Accra and some parts of the country witnessed a major downpour which wreaked havoc to some residents living in low-lying areas.
The rain, which started at about 3.30am on Wednesday, increased in intensity as rooms started getting filled with water.
The drainage system was not particularly helpful because they were choked with all manner of garbage from nearby houses.
When the downpour became intense, the force eventually pushed the garbage away but with disturbing effect at places like the Circle area which is a confluence of major gutters from some parts of the city like Nima, Accra New Town and others.
Areas like the Graphic Road, Malam, Darkuman, Kaneshie First Light and parts of Okaishie among others were not left out in the flooding which followed the downpour.
Many residents hit by the flooding could not help wondering what things would look like when the rainy season sets in full swing towards mid-June or so.
Already, the Ghana Meteorological Services Department has posted a picture of heavy downpour across the country.
Wednesday's downpour coincidentally was also recorded in the Brong Ahafo Region.
Farmers in the region, which is considered the food basket of the country, were full of joy when the rain started to fall.
The downpour meant a lifeline had come for their withering plants.
The rains started on Tuesday and continued until Wednesday, thus keeping most people indoors as it lasted.
There was little or no havoc to property during the storm which preceded the downpour.
At Atebubu, Nkoranza, Yeji, Techiman and their environs, the rain continued until 10 am on Wednesday. The situation was no different in the Ahafo side of the region.
In an interview with Regional Meteorological Officer, Mr. Nkoom, he assured farmers that the rains will continue for sometime, and advised them to continue planting.

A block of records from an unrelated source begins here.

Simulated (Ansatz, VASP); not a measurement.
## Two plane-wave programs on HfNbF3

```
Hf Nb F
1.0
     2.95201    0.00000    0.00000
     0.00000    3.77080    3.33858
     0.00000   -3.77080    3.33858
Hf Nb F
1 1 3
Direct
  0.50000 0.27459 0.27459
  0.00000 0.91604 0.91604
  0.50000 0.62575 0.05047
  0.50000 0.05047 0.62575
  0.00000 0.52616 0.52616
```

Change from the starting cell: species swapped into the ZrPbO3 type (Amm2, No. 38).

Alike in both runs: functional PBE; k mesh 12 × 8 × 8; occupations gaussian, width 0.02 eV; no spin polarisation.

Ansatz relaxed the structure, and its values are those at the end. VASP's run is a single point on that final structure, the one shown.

For the past two months, the rains have been erratic, making it difficult for farmers to make mounds to plant yam.
Farmers who anticipated early rains and planted their maize run into losses as all the plants failed to germinate or withered away soon after germinating.
The price of maize in the region, which is a major producer of the crop, has skyrocketed. Whereas a bag of maize was sold for thirty Ghana Cedis in March, the price has moved to fifty Ghana Cedis at the time filing this report.
In Kumasi, the downpour which started as early as 6am disrupted business activities in the Garden City.
The downpour was characterized by a three-hour rainstorm with intermittent thunder and lightning, which kept workers from both the formal and informal sectors indoors until it was convenient for them to go out.
The newspaper business particularly suffered most as vendors who had converged on the Kejetia terminal, where they collect their supplies, were unable to do so.
There were neither casualties nor property loss, according to the Police, in spite of the heavy downpour.
The flooding at flood-prone areas in the Garden City suffered minimally and the reason for this was attributable to illegal structures by estate developers and individuals on waterways.
Areas within Atonsu, Ahodwo, Buokrom and Aboabo reportedly experienced various degrees of flooding after the downpour.
The lessened incidence of flooding was said to have been as a result of construction of roads and drainage in various parts of the city like the huge drainage at Bremang Junction.
Some concerned residents have appealed to the Kumasi Metropolitan Assembly to enforce its bylaws to prevent people from putting up houses on waterways to avoid flooding.